Posted October. 12, 2012 02:34,   

한국어

A corny joke tells about “how to put an elephant in a freezer.” Politicians bribe an elephant to enter a freezer. Police torture the animal and get it to confess to being a chicken, then put it back in the freezer. A mathematician differentiates it and put it in the freezer. Another version of the joke uses Pierre Fermat. It goes like this: “I have discovered an amazing method to put an elephant in a freezer. But I have too narrow margins to put it down.” This is derived from an episode involving the famed French mathematician, who said he did not put down the process on how he solved a question due to a narrow margin. If one asks a professor to put an element in a freezer, his or her answer would be, “Ask your graduate teaching assistant to do it.”

Another joke asks, "Why is a professor is popular among wealthy leisured ladies? He can come anytime she wants because he always has time." When he sees a lady, there is at least one thing to learn: if he cannot come in person, he will send a teaching assistant instead. This is a joke for laughter, and I surely hope professors will not misunderstand the intent. Nevertheless, an element of hidden truth behind such a joke invokes a feeling of regret. Foreign professors in Korea shake their heads in wonder how a professor is like a ruler can never be defied, to graduate students and teaching assistants.

The Human Rights Center at Seoul National University surveyed 1,380 graduate students about bad practices routinely committed in relations between professors and graduate students. The survey showed 41.6 percent of the graduate students had their rights to study and research infringed on due to negligent preparation for class by professors. About 16 percent said they authored research papers on behalf of professors or senior students, while 28.1 percent said they were forced to participate in events. Other cases included professors forcing them to refrain from taking classes taught by professors whom the former disliked, forcing them to take certain subjects, or demanding money or valuable items in return for serving as thesis reviewers. In other cases, teaching assistants were often forced to wash dishes, go shopping, or pick up laundry for professors, help a professor`s children with their homework, or attend drinking parties against their will.

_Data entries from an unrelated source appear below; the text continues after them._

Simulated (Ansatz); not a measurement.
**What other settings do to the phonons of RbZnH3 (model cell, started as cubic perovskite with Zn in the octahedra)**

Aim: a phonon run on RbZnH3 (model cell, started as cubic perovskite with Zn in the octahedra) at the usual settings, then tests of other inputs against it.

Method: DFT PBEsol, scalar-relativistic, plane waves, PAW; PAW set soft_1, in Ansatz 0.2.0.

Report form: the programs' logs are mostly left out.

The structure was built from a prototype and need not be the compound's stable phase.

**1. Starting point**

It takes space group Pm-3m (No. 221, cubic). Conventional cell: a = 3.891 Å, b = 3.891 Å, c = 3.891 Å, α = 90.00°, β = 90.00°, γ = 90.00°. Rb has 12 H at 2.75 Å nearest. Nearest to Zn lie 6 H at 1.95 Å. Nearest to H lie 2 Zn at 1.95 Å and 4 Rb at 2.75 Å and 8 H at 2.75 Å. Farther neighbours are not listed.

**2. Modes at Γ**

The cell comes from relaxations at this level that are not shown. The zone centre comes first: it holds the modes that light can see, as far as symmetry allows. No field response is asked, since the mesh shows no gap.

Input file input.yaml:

These practices are also prevalent at schools other than Seoul National. Several years ago, a professor at a women’s university ordered a teaching assistant to clean the former’s bathroom, which caused a stir. Sexual harassment cases that often occur also derive from the hierarchical relationship between male professors and female graduate students. Anachronistic practices occur due to the apprenticeship system here, in which the professor holds the authority in approving dissertations for graduation, and the appointment of professors, and which makes it virtually impossible for students to pursue the same academic field as the professor once he or she is stigmatized by the professor. Professors might respond by saying they underwent the same process when they were teaching assistants. But it is wrong for professors to commit such abuses just because they endured them. It is high time that such bad practices end at institutions of higher learning, the place of intellectuals.